Thai Grilled Salmon

 

Ingredients:

1 12oz. fillet of salmon
2 Tbsp chopped cilantro
2 Tsp lime juice

For the Thai ginger rub

1 Tsp ground ginger
1/2 Tsp dried basil
1/4 Tsp paprika
1/4 Tsp ground coriander
1/4 Tsp ground tuneric
1/4 Tsp cayenne pepper
1 Tsp kosher salt

For the green curry sauce

1 Tbsp green curry paste
1/2 Tsp hot curry powder
1 5.6 Oz can of coconut milk
2/3 Cup chicken broth
1 Tsp fish sauce
1 Tsp brown suger
1/2 Tsp basil leaves


Directions:

Mix the ingredients listed in "Thai ginger rub". Place the fillet skin side down on a thick piece of foil (oiled with olive oil). Drizzle the lime juice over the salmon and spread the rub over it. Heat the grill using enough charcoal to make it very hot. Place the salmon on the covered grill for 10 minutes per inch thickness. It should be a light pink throughout. Do not overcook.

Mix the "green curry sauce" ingredients in a small sauce pan. Simmer for 5 minutes. Spoon over the grilled fillet and top with the chopped cilantro.

Yield: Two servings

Notes:

This is an adaptation of a recipe from Bon Appetit. Their name for the recipe was "Thai-Ginger Rubbed Grilled Salmon with Green Curry Sauce". It was written to serve four, but I have tried reduced it for two. Even now you may have leftover from the rub and the curry sauce. I think the proportions would do at least a pound of salmon.

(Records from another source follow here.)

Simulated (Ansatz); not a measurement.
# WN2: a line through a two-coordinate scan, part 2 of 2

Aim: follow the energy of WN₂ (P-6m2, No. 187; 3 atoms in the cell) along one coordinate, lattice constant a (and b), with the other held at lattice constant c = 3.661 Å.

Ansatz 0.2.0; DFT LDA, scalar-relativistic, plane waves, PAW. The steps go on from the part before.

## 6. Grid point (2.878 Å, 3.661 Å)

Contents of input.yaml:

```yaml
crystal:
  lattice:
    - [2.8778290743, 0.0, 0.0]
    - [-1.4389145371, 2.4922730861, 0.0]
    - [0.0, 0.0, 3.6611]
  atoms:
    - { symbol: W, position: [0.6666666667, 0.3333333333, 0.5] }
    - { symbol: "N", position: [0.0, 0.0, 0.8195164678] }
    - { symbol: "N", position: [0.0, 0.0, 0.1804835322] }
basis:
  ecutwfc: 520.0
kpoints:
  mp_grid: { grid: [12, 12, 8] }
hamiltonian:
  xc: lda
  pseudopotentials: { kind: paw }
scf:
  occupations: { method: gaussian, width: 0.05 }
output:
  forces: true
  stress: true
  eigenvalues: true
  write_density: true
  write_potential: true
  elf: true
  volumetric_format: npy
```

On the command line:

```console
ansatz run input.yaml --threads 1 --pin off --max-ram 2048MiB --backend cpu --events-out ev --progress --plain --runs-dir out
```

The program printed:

The smallest container of coconut milk that I have found is 5.6 ounces. That almost guarantees extra curry sauce. Go easy with the fish sauce, or omit it completely. It is strong smelling & tasting, and a little goes a long way.

If you like the character of the ingredients, this is certainly a recipe worth doing. Once you have purchased the spices, the second time will be much easier. It is a simple recipe.